Selling your home can be surprisingly time-consuming and emotionally challenging especially if you've never done it before. At times, it may feel like an invasion of privacy because strangers will come into your home and poke around your closets and cabinets. They will criticise a place that has probably become more than just four walls and a roof to you, and, to top it all off, they will offer you less money than you think your home is worth. With no experience and a complex, emotional transaction on your hands, it's easy for first-time home sellers to make lots of mistakes. But with a little know-how, you can avoid many of these pitfalls altogether. Read on to find out how you can get the highest possible price for your home within a reasonable time-frame—without losing your mind.
So many buyers look for homes online these days, and so many of those homes have photos that you'll be doing yourself a real disservice if you don't have any visuals of your home. At the same time, there are so many poor photos of homes for sale that if you do a good job, it will set your listing apart and help generate extra interest. Good photos should be crisp and clear and should be taken during the day when there is plenty of natural light available. They should showcase your home's best assets. Consider using a wide-angle lens if possible—this allows you to give potential buyers a better idea of what entire rooms look like. Ideally, hire a professional real estate photographer to get top quality results instead of just letting your agent take snapshots on a phone.
Having your home inspected before listing is a good idea if you want to avoid costly surprises once the home is under contract. Further, many states have disclosure rules. Many require sellers to disclose known problems about their homes if buyers ask directly, while others decree that sellers must voluntarily disclose certain issues.
Have a friend or agent, someone with a fresh pair of eyes, point out areas of your home that need work. Because of your familiarity with the home, you may be immune to its trouble spots. Decluttering, cleaning thoroughly, putting a fresh coat of paint on the walls, and getting rid of any odours will also help you make a good impression on buyers.
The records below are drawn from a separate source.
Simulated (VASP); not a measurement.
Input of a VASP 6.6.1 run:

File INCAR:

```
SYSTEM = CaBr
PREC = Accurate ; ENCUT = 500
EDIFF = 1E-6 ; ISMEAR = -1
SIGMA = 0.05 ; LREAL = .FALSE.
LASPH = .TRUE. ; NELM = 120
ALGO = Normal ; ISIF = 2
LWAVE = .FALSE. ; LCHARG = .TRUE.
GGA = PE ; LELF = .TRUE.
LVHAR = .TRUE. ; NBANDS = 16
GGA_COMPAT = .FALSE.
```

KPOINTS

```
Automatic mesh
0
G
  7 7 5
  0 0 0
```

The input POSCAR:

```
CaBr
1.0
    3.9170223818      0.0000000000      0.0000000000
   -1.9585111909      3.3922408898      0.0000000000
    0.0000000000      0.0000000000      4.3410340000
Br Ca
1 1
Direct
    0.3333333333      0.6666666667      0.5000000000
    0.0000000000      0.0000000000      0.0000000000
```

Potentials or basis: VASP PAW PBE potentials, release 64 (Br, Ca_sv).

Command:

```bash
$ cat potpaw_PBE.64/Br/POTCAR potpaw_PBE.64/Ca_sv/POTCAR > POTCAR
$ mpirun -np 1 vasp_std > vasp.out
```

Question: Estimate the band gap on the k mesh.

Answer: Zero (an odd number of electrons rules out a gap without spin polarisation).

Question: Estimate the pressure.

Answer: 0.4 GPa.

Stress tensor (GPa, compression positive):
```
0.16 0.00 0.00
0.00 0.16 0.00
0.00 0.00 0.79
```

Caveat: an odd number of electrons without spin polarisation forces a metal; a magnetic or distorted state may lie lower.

If someone wants to view your house, you need to accommodate them, even if it inconveniences you. And yes, you have to clean and tidy the house before every single visit. A buyer won't know and care if your house was clean last week. It's a lot of work but stay focused on the prize.
Make sure you prepare mentally and financially for less-than-ideal scenarios even if you make don't make any of these mistakes. The house may sit on the market for far longer than you expect, especially in a declining market. If you can't find a buyer in time, you may end up trying to pay two mortgages, having to rent your home out until you can find a buyer, or in dire situations, in foreclosure. However, if you avoid the costly mistakes listed here, you'll be a long way toward putting your best foot forward and achieving that seamless, lucrative sale every home seller hopes for.